International Business Machines Corp. (IBM) CEO Ginni Rometty pledged to grow new businesses
Calls have been the options of choice in International Business Machines Corp.'s (NYSE:IBM) options pits lately. The stock's 10-day International Securities Exchange (ISE), Chicago Board Options Exchange (CBOE), and NASDAQ OMX PHLX (PHLX) call/put volume ratio of 1.91 indicates calls have been bought to open at nearly twice the rate of puts during the last two weeks. What's more, the ratio ranks in the bullishly skewed 90th percentile of its annual range.
IBM calls are again in high demand this morning, with the contracts crossing at 1.4 times the expected intraday rate. Traders are apparently buying to open the security's out-of-the-money March 165 call, in the hopes IBM will topple the strike by the close on Friday, March 20 -- when the front-month options expire.

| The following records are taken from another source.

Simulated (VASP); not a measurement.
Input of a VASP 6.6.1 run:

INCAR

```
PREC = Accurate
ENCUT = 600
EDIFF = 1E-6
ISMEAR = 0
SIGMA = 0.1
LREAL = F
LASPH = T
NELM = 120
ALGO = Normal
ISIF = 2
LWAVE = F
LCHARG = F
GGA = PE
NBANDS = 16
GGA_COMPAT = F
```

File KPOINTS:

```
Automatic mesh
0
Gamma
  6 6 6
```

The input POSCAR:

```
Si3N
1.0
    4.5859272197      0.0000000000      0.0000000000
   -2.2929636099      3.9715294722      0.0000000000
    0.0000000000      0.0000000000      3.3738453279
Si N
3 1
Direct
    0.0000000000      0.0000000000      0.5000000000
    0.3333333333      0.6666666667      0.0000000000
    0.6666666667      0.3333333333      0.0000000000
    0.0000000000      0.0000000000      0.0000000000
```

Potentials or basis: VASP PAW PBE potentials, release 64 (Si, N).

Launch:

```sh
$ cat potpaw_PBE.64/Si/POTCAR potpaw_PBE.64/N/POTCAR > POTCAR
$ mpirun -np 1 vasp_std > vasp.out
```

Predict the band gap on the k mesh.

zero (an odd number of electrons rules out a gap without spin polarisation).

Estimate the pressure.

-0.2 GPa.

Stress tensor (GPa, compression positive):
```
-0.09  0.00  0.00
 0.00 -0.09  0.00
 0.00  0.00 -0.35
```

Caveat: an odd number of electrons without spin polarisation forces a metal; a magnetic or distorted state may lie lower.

This morning, the tech stock is sitting 0.2% higher at $163.06, after International Business Machines Corp. (NYSE:IBM) CEO Ginni Rometty committed to spending $4 billion to grow revenue from new businesses over the next few years. Longer term, however, the shares have struggled -- falling 12% on a year-over-year basis. Should this downtrend resume, a capitulation among option bulls could result in headwinds.